In the previous tutorial, we created a simple "ping" protocol. Most real protocol want their messages to be structured and extensible, which is why most real protocols use protobuf to define their message structures.

Here, we'll create a slightly more complex protocol, which parses & generate protobuf messages. Let's start by importing our dependencies, as usual: 

import chronos
import results # for Opt[T]
import protobuf_serialization, protobuf_serialization/pkg/results

import libp2p

Protobuf encoding & decoding

This will be the structure of our messages: 

syntax = "proto2";

message MetricList {
  message Metric {
    string name = 1;
    float value = 2;
  }

  repeated Metric metrics = 1;
}
We'll create our protobuf types, encoders & decoders, according to this format. To create the encoders & decoders, we are going to use nim-protobuf-serialization library. 
type
  Metric {.proto2.} = object
    name {.fieldNumber: 1.}: Opt[string]
    value {.fieldNumber: 2.}: Opt[float]

  MetricList {.proto2.} = object
    metrics {.fieldNumber: 1.}: seq[Metric]

{.push raises: [].}

func validate(m: Metric): Result[void, string] =
  # although `name` and `value` are optional, they should always be set.
  if m.name.isNone:
    return err("invalid Metric: Metric.name must be set")
  if m.value.isNone:
    return err("invalid Metric: Metric.value must be set")
  ok()

proc encode*(m: Metric): seq[byte] =
  Protobuf.encode(m)

proc decode*(_: type Metric, buf: seq[byte]): Result[Metric, string] =
  try:
    let m = Protobuf.decode(buf, Metric)
    # any metrics that is received (decoded) should be valid
    ?m.validate()
    ok(m)
  except SerializationError as e:
    err("failed to decode Metric from protobuf bytes. " & e.msg)

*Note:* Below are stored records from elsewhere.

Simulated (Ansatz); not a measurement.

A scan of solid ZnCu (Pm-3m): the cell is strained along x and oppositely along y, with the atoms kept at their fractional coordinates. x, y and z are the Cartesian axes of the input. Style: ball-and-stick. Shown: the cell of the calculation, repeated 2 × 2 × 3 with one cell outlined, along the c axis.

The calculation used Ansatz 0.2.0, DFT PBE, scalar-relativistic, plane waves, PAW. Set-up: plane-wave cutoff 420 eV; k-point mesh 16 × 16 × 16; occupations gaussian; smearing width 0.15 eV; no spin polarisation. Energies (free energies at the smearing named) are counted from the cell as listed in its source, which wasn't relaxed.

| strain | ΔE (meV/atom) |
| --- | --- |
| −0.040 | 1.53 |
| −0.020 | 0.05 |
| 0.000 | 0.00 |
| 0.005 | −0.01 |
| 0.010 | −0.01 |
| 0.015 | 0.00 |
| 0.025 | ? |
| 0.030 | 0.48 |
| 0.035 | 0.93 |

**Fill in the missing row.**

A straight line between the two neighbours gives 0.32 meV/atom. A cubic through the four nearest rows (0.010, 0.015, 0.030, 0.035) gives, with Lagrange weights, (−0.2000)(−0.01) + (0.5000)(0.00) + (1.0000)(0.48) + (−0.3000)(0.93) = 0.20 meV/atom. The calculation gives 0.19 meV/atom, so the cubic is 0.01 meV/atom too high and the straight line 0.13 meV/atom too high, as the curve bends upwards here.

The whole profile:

proc encode*(c: MetricList): seq[byte] =
  Protobuf.encode(c)

proc decode*(_: type MetricList, buf: seq[byte]): Result[MetricList, string] =
  try:
    ok(Protobuf.decode(buf, MetricList))
  except SerializationError as e:
    err("failed to decode MetricList from protobuf bytes. " & e.msg)

Results instead of exceptions

As you can see, this part of the program also uses Results instead of exceptions for error handling. We start by {.push raises: [].}, which will prevent every non-async function from raising exceptions.

Then, we use nim-result to convey errors to function callers. A Result[T, E] will either hold a valid result of type T, or an error of type E.

You can check if the call succeeded by using res.isOk, and then get the value using res.value or the error by using res.error.

Another useful tool is ?, which will unpack a Result if it succeeded, or if it failed, exit the current procedure returning the error.

nim-result is packed with other functionalities that you'll find in the nim-result repository.

Results and exception are generally interchangeable, but have different semantics that you may or may not prefer.

Creating the protocol

We'll next create a protocol, like in the last tutorial, to request these metrics from our host 

type
  MetricCallback =
    proc(): Future[MetricList] {.async: (raises: [CancelledError]), gcsafe.}
  MetricProto = ref object of LPProtocol
    metricGetter: MetricCallback

proc new(_: typedesc[MetricProto], cb: MetricCallback): MetricProto =
  var res: MetricProto
  proc handle(stream: Stream, proto: string) {.async: (raises: [CancelledError]).} =
    try:
      let
        metrics = await res.metricGetter()
        asProtobuf = metrics.encode()
      await stream.writeLp(asProtobuf)
    except LPStreamError as exc:
      echo "exception in handler", exc.msg
    finally:
      await stream.close()

  res = MetricProto.new(@["/metric-getter/1.0.0"], handle)
  res.metricGetter = cb
  return res

proc fetch(p: MetricProto, stream: Stream): Future[MetricList] {.async.} =
  let protobuf = await stream.readLp(2048)
  # tryGet will raise an exception if the Result contains an error.
  # It's useful to bridge between exception-world and result-world
  return MetricList.decode(protobuf).tryGet()

proc createSwitch(rng: Rng): Switch {.raises: [LPError].} =
  return SwitchBuilder
    .new()
    .withRng(rng)
    .withAddress(MultiAddress.init("/ip4/0.0.0.0/tcp/0").tryGet())
    .withTcpTransport()
    .withMplex()
    .withNoise()
    .build()
We can now create our main procedure: 
proc main() {.async.} =
  let rng = newRng()
  proc randomMetricGenerator(): Future[MetricList] {.async: (raises: [CancelledError]).} =
    let metricCount = rng.generate(uint32) mod 16
    var metricList: MetricList
    for i in 0 ..< metricCount + 1:
      metricList.metrics.add(
        Metric(
          name: Opt.some("metric_" & $i),
          value: Opt.some(float(rng.generate(uint16)) / 1000.0),
        )
      )
    metricList

  let
    metricProto1 = MetricProto.new(randomMetricGenerator)
    metricProto2 = MetricProto.new(randomMetricGenerator)
    switch1 = createSwitch(rng)
    switch2 = createSwitch(rng)

  switch1.mount(metricProto1)

  await switch1.start()
  await switch2.start()

  let
    stream = await switch2.dial(
      switch1.peerInfo.peerId, switch1.peerInfo.addrs, metricProto2.codecs
    )
    metrics = await metricProto2.fetch(stream)
  await stream.close()

  for metric in metrics.metrics:
    echo metric.name.get(), " = ", metric.value.get()

  await allFutures(switch1.stop(), switch2.stop())
    # close connections and shutdown all transports

waitFor(main())
If you run this program, you should see random metrics being sent from the switch1 to the switch2.